Census count confirms Mass. to lose House seat

By 
Matt Murphy, State House News Service
Dec. 21, 2010

STATE HOUSE, BOSTON, DEC. 21, 2010…. As widely predicted, Massachusetts will lose at least one of its 10 seats in Congress during the 2012 election cycle based on population counts collected during the 2010 Census, according to data released from the U.S. Census Bureau.

During a conference call with reporters, Census Bureau officials confirmed Tuesday morning that Massachusetts is among ten states to be losing at least one U.S. House seat.

The loss of a seat, which will mark the first time since 1992 that there has been a change in the size of the Massachusetts Congressional delegation, will force Beacon Hill lawmakers to begin the process of redrawing districts across the state to account for one fewer representative. The state currently has 10 House districts.

The redistricting process to be undertaken by lawmakers on Beacon Hill will also require state House and Senate maps to be redrawn to account for shifts in population.

The change will not only result in the loss of clout on Capitol Hill, but could negatively impact the level of federal aid the state receives for transportation, education and other programs disbursed through the federal government on a per capita basis.

Commerce Secretary Gary Locke said Tuesday the population counts will determine how $400 billion in annual federal funding is distributed for education, housing, senior services and transportation.

“I could make an argument that that’s the most important impact. Over the next 10 years, we could lose or not gain access to hundreds of millions of dollars that might be available,” House Minority Leader Brad Jones told the News Service on Monday.

Census officials on Tuesday said the nation’s population in 2010 was 308,745,538, up 9.7 percent over the 281.4 million residents in 2000. The Northeast grew 3.2 percent over the decade, the lowest rate of growth among the nation’s four regions. At 14.2 percent, the South grew the fastest followed by the West, at 13.8 percent.

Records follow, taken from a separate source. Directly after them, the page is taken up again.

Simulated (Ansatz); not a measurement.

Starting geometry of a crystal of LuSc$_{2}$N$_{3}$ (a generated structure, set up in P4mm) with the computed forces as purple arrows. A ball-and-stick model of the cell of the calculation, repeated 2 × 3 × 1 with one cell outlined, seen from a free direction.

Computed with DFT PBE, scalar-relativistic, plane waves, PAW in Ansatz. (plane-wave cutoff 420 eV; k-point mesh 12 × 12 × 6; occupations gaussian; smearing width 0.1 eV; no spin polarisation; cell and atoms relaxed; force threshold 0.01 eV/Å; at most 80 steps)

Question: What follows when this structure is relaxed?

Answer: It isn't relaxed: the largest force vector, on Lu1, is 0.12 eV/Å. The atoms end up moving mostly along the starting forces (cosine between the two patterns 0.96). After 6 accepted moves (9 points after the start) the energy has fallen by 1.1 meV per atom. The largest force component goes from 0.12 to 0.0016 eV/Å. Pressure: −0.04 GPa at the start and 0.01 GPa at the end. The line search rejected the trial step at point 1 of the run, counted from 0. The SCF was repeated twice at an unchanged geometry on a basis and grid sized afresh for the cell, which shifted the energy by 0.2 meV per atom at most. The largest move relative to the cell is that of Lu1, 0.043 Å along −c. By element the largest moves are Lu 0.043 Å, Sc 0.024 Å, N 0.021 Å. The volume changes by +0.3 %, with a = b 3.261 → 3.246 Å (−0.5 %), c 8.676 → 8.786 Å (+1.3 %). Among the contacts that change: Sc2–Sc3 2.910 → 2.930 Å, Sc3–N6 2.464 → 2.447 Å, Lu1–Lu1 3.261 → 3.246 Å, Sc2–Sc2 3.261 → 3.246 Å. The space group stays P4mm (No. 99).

Officials said Massachusetts is not among the five slowest growing states: Michigan, Rhode Island, Louisiana, Ohio and New York. Massachusetts is among the top five states as measured by population density.

Secretary of State William Galvin had been "hopeful" that Massachusetts could avert the loss of a Congressional seat, as the state managed to do in 2000, through an aggressive Census count, combined with less thorough counts in other states.